Bad: A few minutes into the scene, we see a comet come up on the computer screen, in full color. Lily McKee, the lead astronomer, says that it is "Fletcher's comet", with a period of 4000 years. Good: An image taken through the 'scope would be in black and white (technically, "greyscale"), unless they use false color imaging. In that case, the image would still not look like what they displayed-- the colors would be more garish and psychedelic looking. Images are commonly displayed with weird colors to help enhance faint details. Next, they imply that the comet is being observed for the first time here (note: they implied this, not stated it, so I may be being too tough here). If it has a period of 4000 years, when exactly did Fletcher discover it? I'm guessing Fletcher was not a common name in 2000 B.C. Sounds like they threw in the period to make it sound more dramatic. Also, the comet was shown to be very bright, which implies it was close. However, comets take months to get from the distance of the asteroid belt to Earth's orbit. The asteroids themselves made it in record time as well. At 60,000 mph (the speed stated in the movie) it would take about a half a year to get from there to here. Lastly, if it were that bright that far away, it would have been discovered much earlier, like months before. Hale-Bopp, an extremely bright comet currently visible (in February 1997) in the northern hemisphere, was discovered out past Jupiter years before closest approach. Incidentally (minor nitpick here): astronomers refer to comets as "Comet So-and-so", not "So-and-so's Comet". It is officially "Comet Halley", not "Halley's Comet". So they should have called it "Comet Fletcher".
Bad: They always use miles in the movie. Good: Real astronomers use kilometers. Hardcore astronomers use centimeters.
Bad: Our Hero, Lily McKee (the head astronomer), is 29 years old, has a PhD, is director of a national observatory and has a 10 year old son. Good: It is about right to have a PhD by 29 (I was 29 when I got mine), but then to be appointed head of a national observatory? Nope. She would have to go through years of postdoctoral research, then get an assistant professorship, tenure track, and then get her appointment. And when exactly did she have time to give birth to and raise a son? Realistically, she should have been about 40 years old, or else she got her PhD at age 11.

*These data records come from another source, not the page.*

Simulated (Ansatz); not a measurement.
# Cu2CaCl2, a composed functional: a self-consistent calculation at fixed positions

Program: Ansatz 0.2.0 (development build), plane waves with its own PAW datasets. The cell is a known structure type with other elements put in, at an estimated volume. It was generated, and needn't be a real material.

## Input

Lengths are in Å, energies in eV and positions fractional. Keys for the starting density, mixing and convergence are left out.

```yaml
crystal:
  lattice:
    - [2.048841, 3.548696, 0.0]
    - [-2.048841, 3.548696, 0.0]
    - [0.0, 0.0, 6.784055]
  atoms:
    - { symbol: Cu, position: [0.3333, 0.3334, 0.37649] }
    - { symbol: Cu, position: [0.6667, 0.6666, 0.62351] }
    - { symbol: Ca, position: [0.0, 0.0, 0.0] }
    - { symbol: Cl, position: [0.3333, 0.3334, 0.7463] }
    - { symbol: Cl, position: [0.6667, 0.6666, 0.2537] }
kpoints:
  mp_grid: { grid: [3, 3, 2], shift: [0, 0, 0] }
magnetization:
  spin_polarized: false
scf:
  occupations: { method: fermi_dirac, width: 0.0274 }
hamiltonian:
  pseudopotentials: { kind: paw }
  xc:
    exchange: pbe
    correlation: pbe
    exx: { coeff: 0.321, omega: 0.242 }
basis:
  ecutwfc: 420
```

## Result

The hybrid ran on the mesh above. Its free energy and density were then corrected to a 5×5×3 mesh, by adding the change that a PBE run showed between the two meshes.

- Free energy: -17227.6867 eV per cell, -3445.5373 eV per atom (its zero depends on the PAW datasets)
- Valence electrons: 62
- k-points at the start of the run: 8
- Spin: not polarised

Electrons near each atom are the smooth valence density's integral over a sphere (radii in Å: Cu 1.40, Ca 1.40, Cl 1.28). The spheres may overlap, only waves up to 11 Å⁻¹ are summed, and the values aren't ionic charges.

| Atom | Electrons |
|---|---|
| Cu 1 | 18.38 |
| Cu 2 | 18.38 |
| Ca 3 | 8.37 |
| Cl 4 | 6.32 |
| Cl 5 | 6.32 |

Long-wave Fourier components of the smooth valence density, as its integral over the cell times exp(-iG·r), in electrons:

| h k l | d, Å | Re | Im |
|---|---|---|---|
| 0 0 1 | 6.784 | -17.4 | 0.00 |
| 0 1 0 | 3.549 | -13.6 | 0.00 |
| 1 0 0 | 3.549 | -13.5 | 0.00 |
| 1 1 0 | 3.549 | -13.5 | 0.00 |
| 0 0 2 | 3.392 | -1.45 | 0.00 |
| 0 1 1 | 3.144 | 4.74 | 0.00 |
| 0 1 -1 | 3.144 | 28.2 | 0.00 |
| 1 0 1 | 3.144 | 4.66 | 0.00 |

Bad: Minutes before the rock hits the dam, we see it enter the atmosphere. Good: At 60,000 miles per hour, that rock will go through the atmosphere in a few seconds, unless it is at a very shallow angle. At an angle that small it would skip off the atmosphere like a rock on water. This brings up another point. When small meteors hit the ground, the impact velocity is actually very small!. Only large (like, hundreds of meters across) meteors will actually hit the ground with a large enough force to cause an explosion. Small ones slow down drastically when they hit the atmosphere, and reach a speed of only a few hundred kilometers an hour while they are still many kilometers in the air. They reach terminal velocity, and go no faster. Note that a meteorite hit a car in New York, and while the car was ruined, there was no explosion. It was like dropping a chunk of metal from a few hundred meters up. That's how slowly these things move. So the original small rock that hit near the truck in Montana would not have exploded, but simply plopped to the ground. It wouldn't have even been hot! It would have plenty of time to cool off on its way down.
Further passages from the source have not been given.